-Make a “Mumkin!” First cut out a lid on a fresh pumpkin (keep the stem) and remove seeds and pulp. Using a drill or large nail, make holes just wide enough to fit in flower stems. Select mums in oranges, reds, and golds. Cut the stems about a half inch from the flower head, long enough to poke into the holes. Space the holes so the entire pumpkin is covered in the flowers! If you keep the inside of the pumpkin moist, the flowers will last several days.
-Remember a pumpkin is like a vase. A plump fresh pumpkin can be scooped out and made into a “basket” and filled to overflowing with wildflowers or your flowers of choice. Use as a centerpiece surrounded by pretty candles and a variety of gourds.
-Small pumpkin varieties can be scooped out and use to hold hot soup or vegetable dips.

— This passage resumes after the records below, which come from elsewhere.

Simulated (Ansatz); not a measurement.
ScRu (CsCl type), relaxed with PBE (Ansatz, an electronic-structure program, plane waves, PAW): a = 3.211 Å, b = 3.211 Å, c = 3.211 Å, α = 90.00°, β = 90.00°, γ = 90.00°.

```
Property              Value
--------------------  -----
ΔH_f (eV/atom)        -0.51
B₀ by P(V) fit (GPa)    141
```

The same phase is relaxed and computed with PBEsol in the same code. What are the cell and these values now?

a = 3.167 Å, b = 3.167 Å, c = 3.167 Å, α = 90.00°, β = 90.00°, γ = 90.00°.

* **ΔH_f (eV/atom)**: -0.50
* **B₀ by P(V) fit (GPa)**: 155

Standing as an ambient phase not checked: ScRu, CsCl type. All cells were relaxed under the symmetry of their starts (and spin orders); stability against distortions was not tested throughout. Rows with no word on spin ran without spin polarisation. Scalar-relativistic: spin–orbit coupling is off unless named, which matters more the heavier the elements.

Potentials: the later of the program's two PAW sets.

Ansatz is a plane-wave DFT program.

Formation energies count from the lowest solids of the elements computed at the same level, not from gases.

Pumpkins are very American and were used by our Native Americans and early settlers. They were an important crop for the Pilgrims, as revealed in this poem from 1683. Colonists used to recite this rhyme because they realized the importance of pumpkin in their diet:
“We had pumpkins in the morning, and pumpkins at noon;
If it were not for pumpkins, we’d be undone soon.”
And Henry David Thoreau had even another use for a pumpkin:
“I would rather sit on a pumpkin and have the seat all to myself than be crowded on a velvet cushion.”
I think I would rather use that pumpkin to make the risotto from the cookbook than sit on it, but to each his own!